Category Archives: JSON

JQ for JSON Files and Feeds

The opensource jq utility is an enormously handy tool for quick-and-dirty parsing of JSON files or feeds. The tool was created by Stephen Dolan in 2012 as a lightweight C-program. Its available for free download on various platforms including Windows, Mac and Linux. jq is particularly well-suited for lightweight and quick ETL-type work frequently undertaken by security specialists working in data-intensive environments.

The tool’s usage and style will be familiar to those accustomed to working in Linux or other Unix distributions–it’s similar to the sed/awk/grep genre of parsing utilities. Feeding JSON into jq with few or no options at all will result in it ‘prettifying’ text into a nicely-formatted, colorized output that is much easier to read and to gain a sense of the document organization. Investing time in learning it’s more advanced functions will be worthwhile to those who routinely deal with JSON feeds.
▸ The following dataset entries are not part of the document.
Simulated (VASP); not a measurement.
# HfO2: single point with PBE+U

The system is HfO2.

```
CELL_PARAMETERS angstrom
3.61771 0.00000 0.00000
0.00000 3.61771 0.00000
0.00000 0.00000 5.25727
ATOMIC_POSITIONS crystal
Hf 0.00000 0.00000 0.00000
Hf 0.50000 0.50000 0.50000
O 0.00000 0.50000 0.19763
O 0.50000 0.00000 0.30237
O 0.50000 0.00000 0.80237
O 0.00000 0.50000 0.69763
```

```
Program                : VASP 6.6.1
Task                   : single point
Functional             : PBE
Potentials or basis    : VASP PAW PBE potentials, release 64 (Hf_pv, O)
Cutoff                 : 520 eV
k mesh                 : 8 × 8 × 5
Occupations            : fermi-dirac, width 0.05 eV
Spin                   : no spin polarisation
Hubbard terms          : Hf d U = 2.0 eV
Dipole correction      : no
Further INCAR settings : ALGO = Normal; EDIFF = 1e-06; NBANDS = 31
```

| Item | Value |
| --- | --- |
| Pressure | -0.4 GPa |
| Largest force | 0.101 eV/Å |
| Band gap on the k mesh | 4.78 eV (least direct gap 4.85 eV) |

There are various YouTube and webpage tutorials to aid in learning the tool. In addition, there is a wide community of support–if you run into an issue, chances are you will find it asked and answered on a forum somewhere. The purpose here is to introduce some examples to see how it can be useful to those of us with in a security niche who may have not run into it previously

Some Examples

Looking back at the JSON CVE feed files from NVD discussed in the last few blog articles, it’s simple to find useful places where one can apply jq. In our first example we use jq with no options (except colorize) to format and NVD JSON file:

rzupancic@tiserver:~/CVE$ cat nvdcve-1.1-2009.json | jq -C
{
CVE_data_type“: “CVE”,
“CVE_data_format”: “MITRE“,
“CVE_data_version”: “4.0“,
CVE_data_numberOfCVEs“: “5001“,
“CVE_data_timestamp”: “2020-11-24T08:56Z“,
“CVE_Items”: [
{
“cve”: {
“data_type”: “CVE“,
“data_format”: “MITRE“,
“data_version”: “4.0“,
“CVE_data_meta”: {
“ID”: “CVE-2009-0001“,
“ASSIGNER”: “cve@mitre.org

Later on we will discuss the field in bold above–CVE_data_numberOfCVEs–in an advanced example.

Compare the above output to the raw output of cat’ing the file and you will see an immediate benefit of jq. The formatting is nice for getting an overview of the data–a quick view of the data’s keys and nesting. Harnessing the real power of the utility requires acquiring some basic proficiency in navigating the data’s keys and arrays together with the utility’s filtering options and built-in functions.

In the next example, also using the NVD JSON files, suppose one wanted to parse out and view all of the CVE ID’s–we introduce the use of a filter:

rzupancic@tiserver:~/CVE$ cat nvdcve-1.1-2009.json | jq -C .CVE_Items[].cve.CVE_data_meta.ID
“CVE-2009-0001”
“CVE-2009-0002”
“CVE-2009-0003”
“CVE-2009-0004”
“CVE-2009-0005”
“CVE-2009-0006”
“CVE-2009-0007”
“CVE-2009-0008”
“CVE-2009-0009”
“CVE-2009-0010”
“CVE-2009-0011”
“CVE-2009-0012”
“CVE-2009-0013”

Other keys can be added to the query filter to selectively add complexity and delve deeper into an investigation of the CVEs–all within a single command line.

JQ with Web Services

To demonstrate how to grab data directly from a web service, here is an example of using the curl utility together with jq to easily parse an API call on a SecurityTrails whois API feed–in this case to capture the nameservers of a domain. Note that this example, as well as the last, takes into account the use of arrays in JSON to organize data as ordered sequences–hence the use of brackets to dereference arrays in addition to the periods that dereference keys (as in key/value pairs).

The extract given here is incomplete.